A comparative tool for Fortune 500 data
The Fortune 500 is a list compiled and published annually by Fortune Magazine, which ranks the largest public and private corporations in the United States by their total revenue. Fortune also maintains the Fortune 1000 and Fortune 100, which is the superset and the subset, respectively, of the Fortune 500 list. Additionally, Fortune has expanded into global markets, publishing the annual Fortune Global 2000 list to account for companies based in non-US countries. If you are a interested in learning more about Fortune Magazine and the Fortune 500, you can click here to search through the magazine and here to check out the list and get a comprehensive breakdown of each company.
The dataset that I used contains information from the Fortune 1000 and can be found on Kaggle here. The raw dataset includes the current and previous (2017) ranking, CEO, revenues and profits for the fiscal year, change in revenues and profits, asset value, market value, number of employees, sector, industry, years on the Fortune 500 list, location (city and state), and GPS coordinates for each company. For my project, I chose to subset and focus on Fortune 500 data. After a brief glance at the data, I converted several of the columns from character columns to numeric columns, to ease calculations and plotting.
I created a web application that provides a general overview of Fortune 500 companies. This visualization tool allows for streamlined comparative analyses across multiple companies, sectors, states.
One of the most straight-forward and easiest analyses to visualize is a company's revenues versus profits. Upon first glance, I am quite perplexed at Fortune's methodology in ranking, since profits seem to be a better way to assess a company's financial health. Despite being their statuses as Fortune 500 corporations, there are a shocking number of companies running at a negative profit. However, I have a limited finance background, and there may be many other reasons that companies choose to operate at such levels. In line with this cursory analysis, I also calculated the revenues and profits per employee, which can be viewed as general measures of productivity and performance. Upon normalizing by the number of employees, the differences in revenues and profits between companies seem to become much smaller, which could be useful to assess the impact of employee size on financial well-being of a company.
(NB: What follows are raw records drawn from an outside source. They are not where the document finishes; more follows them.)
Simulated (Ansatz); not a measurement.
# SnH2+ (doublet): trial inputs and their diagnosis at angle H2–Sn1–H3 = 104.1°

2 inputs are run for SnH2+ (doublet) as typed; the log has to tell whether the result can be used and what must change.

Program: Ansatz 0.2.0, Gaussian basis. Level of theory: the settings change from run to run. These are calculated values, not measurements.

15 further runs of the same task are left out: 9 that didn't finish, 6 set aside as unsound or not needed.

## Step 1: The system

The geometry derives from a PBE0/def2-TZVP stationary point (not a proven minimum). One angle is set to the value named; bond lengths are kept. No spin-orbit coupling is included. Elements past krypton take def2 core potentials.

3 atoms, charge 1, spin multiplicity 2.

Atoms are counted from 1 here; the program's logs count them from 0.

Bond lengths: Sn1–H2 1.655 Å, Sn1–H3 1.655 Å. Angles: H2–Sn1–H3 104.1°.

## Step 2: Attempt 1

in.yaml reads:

While looking at the data, I noticed (thanks to Devon Blumenthal), that the "Years on Fortune 500 List" ranged from 0 to 24. This seemed quite odd, considering the list was first published in the 1950s (well past 24 years ago). Upon a quick internet search, I learned that there was a massive overhaul in the methodology of the Fortune 500 in 1995, allowing "service" companies, including Wal-Mart, AT&T, and McDonald's, to obtain the prestigious title.
Next, the web application can be used to compare two different companies together. This includes company name, CEO, current and change in rank (from the previous year), sector and industry, revenues and profits (and percent changes), assets, market values, number of employees, and years on the list. As I work on this application, I plan on adding more descriptive details, as well as interactive features to ease comparison of the two corporations.
Similarly, this tool can be used to compare the breakdown of two different sectors, to see their industry breakdown as well as their financial performances.
I was initially interested in this dataset because it included latitudinal and longitudinal information for each company's headquarters. However, I quickly realized that the GPS coordinates were not specific to the address of the actual company, but were actually coordinates for the city. This only became evident when I looked at the companies based in NYC (58 companies), which were all overlaid on top of each other. While the information to break down the data by city and state was still usable, I was unable to use Leaflet in the way that I preferred. I may try and incorporate company HQ information at a future point, but don't know whether this would add value at this point. Despite this small snafu, I was still able to provide a breakdown of the financials by state.
The Future is Female:
Last but not least, I included a section to highlight the female CEOs of the Fortune 500. As a woman (in STEM) myself, this is an important issue that I deal with on a daily basis. Out of this list of 500, there are only 25 female CEOs. I provided a small biography, with a link in the description of each female CEO if the user is interested. I hope that this will shed some light on this topic and that we can improve in the future!
As with any project and analysis, there is always more that can be done.
(1) Adding more simple visualizations and quantitative analyses that can be applied to the list as a whole. One suggestion from my colleague Davy Brostowitz (formerly worked with financial data in Sony) was to divide the revenue versus profits plots into quadrants, essentially providing a new way to profile these companies. More (not quite specific) information can be found here and here. I am also interested in looking more into how to maximize profits, and profits per employee (sign of internal productivity). I may also include the option to remove Wal-Mart from the graphs, because it makes it difficult to look at the other companies.
(2) Updating UI/UX of the application, generally. One aspect that I would specifically like to work on is adding colors to the company profile comparison (i.e. green or red to indicate increase or decrease, respectively).
(3) I would like to include more timepoints, to allow users to see how companies shift throughout the years.
(4) I am working on the Future is Female tab to improve the appearance and include references where necessary.
(4) I am working on including a page for references, and a page that specifically gives information about me.